Now what was the objective of IDN support again? Was it to get around the use and display of ASCII names? We do not appear to be making a huge amount of progress here if we need to display the ASCII encoded forms as the only available means of prevention of various forms of passing-off and phishing attacks using the combination of DNS and IDNs. Wasn't the objective to create a DNS solution that was equally natural and equally 'secure' in the context of every language and every script? If the universal answer, when there is some element of doubt about the integrity of the DNS name, is to return to the base ASCII presentation of the punycode encoded DNS name then we've only succeeded in making the DNS more complex for non-English users, rather than easier and more 'natural'. Whoops.

If the intention in the IDN effort was to preserve the deterministic property of DNS resolution, such that a DNS query can be phrased deterministically and not have the query degenerate into a search term or require the application of fuzzy logic to complete the query, then we aren't quite there yet. The underlying observation is that languages are indeed human use systems. They can be tricky, and they invariable use what appear to be rules in strange and inconsistent ways. They are resistant to automated processing and the application of rigid rule sets. The canonical name forms that are produced by nameprep-like procedures are not comprehensive, nor does it appear that such a rigidly defined rule-driven system can produce the desired outcomes in all possible linguistic situations. And if the intention of the IDN effort was to create a completely "natural" environment using a language environment other than English and a display environment that is not reliant on ASCII and ASCII glyphs, while preserving all the other properties of the DNS, then the outcome does not appear to match our original IDN expectations.

The underlying weakness here is the implicit assumption that in the DNS what you see is what you get, and that two DNS names that look identical are indeed references to the same name and when resolved in the DNS produce precisely the same resolution outcome. When you broaden the repertoire of appearances of the DNS, such that the entire set of glyphs can be used in the DNS, then the mapping from glyph to underlying code point is not in and of itself unique. Any effort to undertake such a mapping needs additional context in the form of a language and script context. But the DNS does not carry such a context, making the task of maintaining uniqueness and determinism of DNS name translation essentially impossible if we also want to maintain the property that it's the appearance, or presentation format, of DNS names to the user that is the foundation stone of the integrity of our trust in the DNS.

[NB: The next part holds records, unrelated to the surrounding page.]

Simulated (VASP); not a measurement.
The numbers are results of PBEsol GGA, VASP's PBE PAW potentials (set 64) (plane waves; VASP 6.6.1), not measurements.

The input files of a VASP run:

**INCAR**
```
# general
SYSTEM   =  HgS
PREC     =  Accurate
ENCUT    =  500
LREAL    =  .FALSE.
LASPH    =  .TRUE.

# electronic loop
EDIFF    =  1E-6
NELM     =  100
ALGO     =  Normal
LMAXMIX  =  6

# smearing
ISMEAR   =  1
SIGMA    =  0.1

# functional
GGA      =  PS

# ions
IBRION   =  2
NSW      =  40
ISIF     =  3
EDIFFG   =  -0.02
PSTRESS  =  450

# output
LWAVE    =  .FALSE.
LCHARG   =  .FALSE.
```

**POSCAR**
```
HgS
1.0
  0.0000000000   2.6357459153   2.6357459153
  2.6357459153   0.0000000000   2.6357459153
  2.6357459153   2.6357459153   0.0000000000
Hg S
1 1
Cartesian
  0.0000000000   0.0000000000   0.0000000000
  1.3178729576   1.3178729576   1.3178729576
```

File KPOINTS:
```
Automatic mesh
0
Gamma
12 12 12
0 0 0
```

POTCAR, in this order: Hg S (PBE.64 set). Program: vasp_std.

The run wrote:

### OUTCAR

IDNS, TLDs and the Politics of the DNS

So why is there a very active debate, particularly within ICANN-related forums, about putting IDN codes into the root of the DNS as alternative top level domains?

I have seen two major lines of argument here; namely the argument that favours the existence of IDNs in all parts of the DNS, including the top level domains, and the argument which favours a more restricted view of IDNs in the root of the DNS that links their use to that of an existing (ASCII-based) DNS label in the top level domain zone.

As far as I can tell, those who favour the approach of using IDNs in the top level zone as just another DNS label see this as a natural extension of adding punycode-encoded name entries into lower levels of the DNS. Why should the root of the DNS be any different, in terms of allowing IDNs? Why should a non-Latin script user of the Internet have to enter the top level domain code in its ASCII text form, while the remainder of the string is entered in a local language? And in right-to-left scripts, where does this awkward ASCII appendage sit when a user attempts to enter it into an application?

Surely, goes the argument, the more natural approach is to allow any DNS name to be wholly expressable in the language of the user, and this implies that all parts of the DNS should be able to carry native language-encoded DNS names. After all, コンピュータは予約する.jp looks just plain wrong as a mono-lingual domain name. What's that .jp appendage doing there in that DNS name? Surely a Japanese user should not have to resort to an ASCII English abbreviation to enter in the country code for Japan, when 日本 is obviously more 'natural' in the context of a Japanese use of Japanese script. If we had punycode top level domains then, goes the line of argument, a user could enter the entire domain name in their language and have the punycode encoding happen across the entire name string, and then successfully perform a DNS lookup on the punycode equivalent. This way the user would enter the Japanese character sequence: コンピュータは予約する.日本 and have the application translate this to the DNS string xn--88j0bve5g9bxg1ewerdw490b930f.xn--wgv71a. For this to work in its entirety in a uniform and consistent fashion the name xn--wgv71a needs to be a top level domain name.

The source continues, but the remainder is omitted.